Russian Su-34 fighter jet crashes into a residential building near Ukraine

Russian authorities cite engine malfunction for the mishap.
Ameya Paleja
Russian Air Force, Sukhoi Su-34
Russian Air Force, Sukhoi Su-34

Russian Air Force/Wikimedia Commons 

A Russian Su-34 aircraft crashed into a Soviet-era residential building in Yesyk in southern Russia shortly after taking off from a nearby airbase. Moments later, the building turned into a giant fireball and, as recent reports, has claimed at least 13 lives while injuring 19, South China Morning Post reported.

As the conflict in Ukraine is about to enter its ninth month, the fighting has become more intense recently, and Russia has been attacking Kyiv with kamikaze drones. While Russia's advances have reportedly suffered the loss of men and machinery at the hands of Ukrainian forces, non-combat incidents have also increased at the Russian end.

Since February 24, the day Russian troops invaded Ukraine, the aggressor country has seen ten non-combat crashes of warplanes, including the Su-34 mishap, NPR reported.

What is Su-34?

The Su-34 is Russia's most advanced fighter aircraft currently in deployment. The aircraft, referred to by NATO as Fullback first took flight under the Soviet regime in 1990 but, after the fall of the Soviet Union, took nearly two and half decades to enter service.

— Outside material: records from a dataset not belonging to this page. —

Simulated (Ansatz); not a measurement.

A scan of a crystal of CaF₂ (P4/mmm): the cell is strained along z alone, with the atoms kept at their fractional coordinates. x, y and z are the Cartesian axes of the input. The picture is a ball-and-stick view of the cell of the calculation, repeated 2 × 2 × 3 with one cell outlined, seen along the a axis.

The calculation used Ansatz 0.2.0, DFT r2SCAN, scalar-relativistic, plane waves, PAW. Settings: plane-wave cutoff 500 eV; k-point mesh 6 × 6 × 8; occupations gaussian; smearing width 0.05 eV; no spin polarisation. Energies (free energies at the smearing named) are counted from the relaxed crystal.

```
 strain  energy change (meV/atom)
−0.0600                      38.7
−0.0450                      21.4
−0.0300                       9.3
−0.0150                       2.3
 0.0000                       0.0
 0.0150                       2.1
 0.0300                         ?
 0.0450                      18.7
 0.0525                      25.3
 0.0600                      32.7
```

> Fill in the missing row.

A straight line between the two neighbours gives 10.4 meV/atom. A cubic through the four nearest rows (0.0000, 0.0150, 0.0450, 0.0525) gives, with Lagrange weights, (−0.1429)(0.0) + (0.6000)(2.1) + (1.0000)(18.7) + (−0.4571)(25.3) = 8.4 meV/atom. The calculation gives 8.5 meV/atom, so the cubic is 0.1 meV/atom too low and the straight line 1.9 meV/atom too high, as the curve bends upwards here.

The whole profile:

The Su-34 is a twin-engine, twin-pilot, and supersonic strike aircraft. Powered by Saturn AL-31 turbofan engines, the aircraft has a cruise speed of 800 miles (1,300 km) an hour and can race to 1,200 mph (1,900 km) an hour (Mach 1.8) at altitudes. The Su-34 is designed and built to carry a large spectrum of armaments ranging from guided bombs to air-to-air missiles, air-to-surface missiles, and cruise and anti-radiation missiles.

The Su-34 has a service ceiling of 56,000 feet (17,000 m). So, why was it flying so low that it hit a nine-story building?

Reasons for Su-34 crash

Yeysk is a coastal city on the Sea of Azov. Across the Sea is the Ukrainian city of Mariupol, which has been under Russian control. The airbase at Yeysk has been quite active in recent times and has become a base for the Su-34 aircraft, with as many as ten photographed by satellites earlier this month, The Drive said in its report.

According to the Russian Defense Ministry, the aircraft was on a training sortie when one of its engines malfunctioned and caught fire. The pilots managed to eject safely moments before the plane slammed into the building. It is not clear if the aircraft was carrying any of its armaments. However, the Su-34 has the largest fuel-carrying capacity of any other tactical jet being flown today.

As we have seen, a crash during take-off when the aircraft is fuelled up is likely to lead to giant fireballs. Five floors of the building were on fire that encompassed an area of over 21,500 feet, SCMP report said.

A #Russian fighter jet crashed into a residential building during training flight in the southern #Russian city of #Yeysk on Monday. Russian Defence Ministry said that Yeysk plane crash was caused by engine fire#russia #kyiv #anews pic.twitter.com/f0oHvjfuPk

After the fire was put out, authorities completed the search of the rubble to find a total of 13 bodies, including three children, NPR said. Russia has opened a criminal investigation into the crash.